Hot Tub Temperatures

Most hot tubs can be heated as high as 40 degrees Celsius. It’s recommended that adults spend no longer than 15 or 20 minutes in a hot tub running at that temperature. If children between the ages of 5 and 12 are using the hot tub, not only should the water temperature be reduced, but the amount of time they spend in the water should also be decreased. Bringing the water temperature below the normal internal body temperature of 37C can significantly reduce the chances of overheating. And children should spend no more than five minutes at a stretch in the hot tub before they get out and cool off.

Height Prerequisites

No matter their age children should be tall enough to be able to stand flat footed on the hot tub floor with their mouth and nose clearly above the water. This allows them a chance to help themselves should their hair or body part get stuck in the drain or filter. And while many hot tub manufacturers have taken care to prevent such a situation, the possibility should not be ignored. Every user of the hot tub should know the location of the hot tub kill switch and how to use it.

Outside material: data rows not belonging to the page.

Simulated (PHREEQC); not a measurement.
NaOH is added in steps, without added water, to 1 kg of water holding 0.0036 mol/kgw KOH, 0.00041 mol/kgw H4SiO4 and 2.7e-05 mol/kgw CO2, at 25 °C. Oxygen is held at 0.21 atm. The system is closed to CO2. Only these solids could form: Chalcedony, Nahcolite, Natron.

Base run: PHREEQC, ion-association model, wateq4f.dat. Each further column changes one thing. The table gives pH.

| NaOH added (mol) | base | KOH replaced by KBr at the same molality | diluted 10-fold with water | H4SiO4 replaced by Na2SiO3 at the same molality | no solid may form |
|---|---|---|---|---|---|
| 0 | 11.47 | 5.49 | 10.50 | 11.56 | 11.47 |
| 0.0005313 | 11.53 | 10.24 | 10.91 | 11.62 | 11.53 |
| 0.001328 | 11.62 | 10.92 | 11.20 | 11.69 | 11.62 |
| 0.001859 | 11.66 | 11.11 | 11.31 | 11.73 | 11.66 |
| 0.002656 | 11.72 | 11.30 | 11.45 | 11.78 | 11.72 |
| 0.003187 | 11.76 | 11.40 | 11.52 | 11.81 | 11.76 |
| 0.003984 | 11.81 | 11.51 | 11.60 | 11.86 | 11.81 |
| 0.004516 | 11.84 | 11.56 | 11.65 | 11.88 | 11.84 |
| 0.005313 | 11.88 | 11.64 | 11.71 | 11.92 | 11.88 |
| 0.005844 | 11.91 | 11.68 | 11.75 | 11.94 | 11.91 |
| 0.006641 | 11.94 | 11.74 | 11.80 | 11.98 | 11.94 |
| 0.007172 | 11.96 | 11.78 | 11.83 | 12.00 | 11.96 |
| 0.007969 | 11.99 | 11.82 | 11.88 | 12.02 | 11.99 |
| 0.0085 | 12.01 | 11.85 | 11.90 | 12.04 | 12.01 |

Because of their elevated temperatures, hot tubs can quickly dehydrate people of any age. But it can happen much more quickly in children. Therefore, it’s important to ensure children are well hydrated before using the hot tub as well as after. Pay particular attention to children for any signs of dizziness, sleepiness or nausea.

Full Body Submersion

Although many adults love the feeling of submerging themselves up to their necks in the warm bubbling water, children should be prevented from doing so. Again, it could lead to them overheating much faster than it would an adult. Have them sit on the side of the hot tub and dangle their legs in the water or make use of a children’s seat that keeps their upper torso out of the water.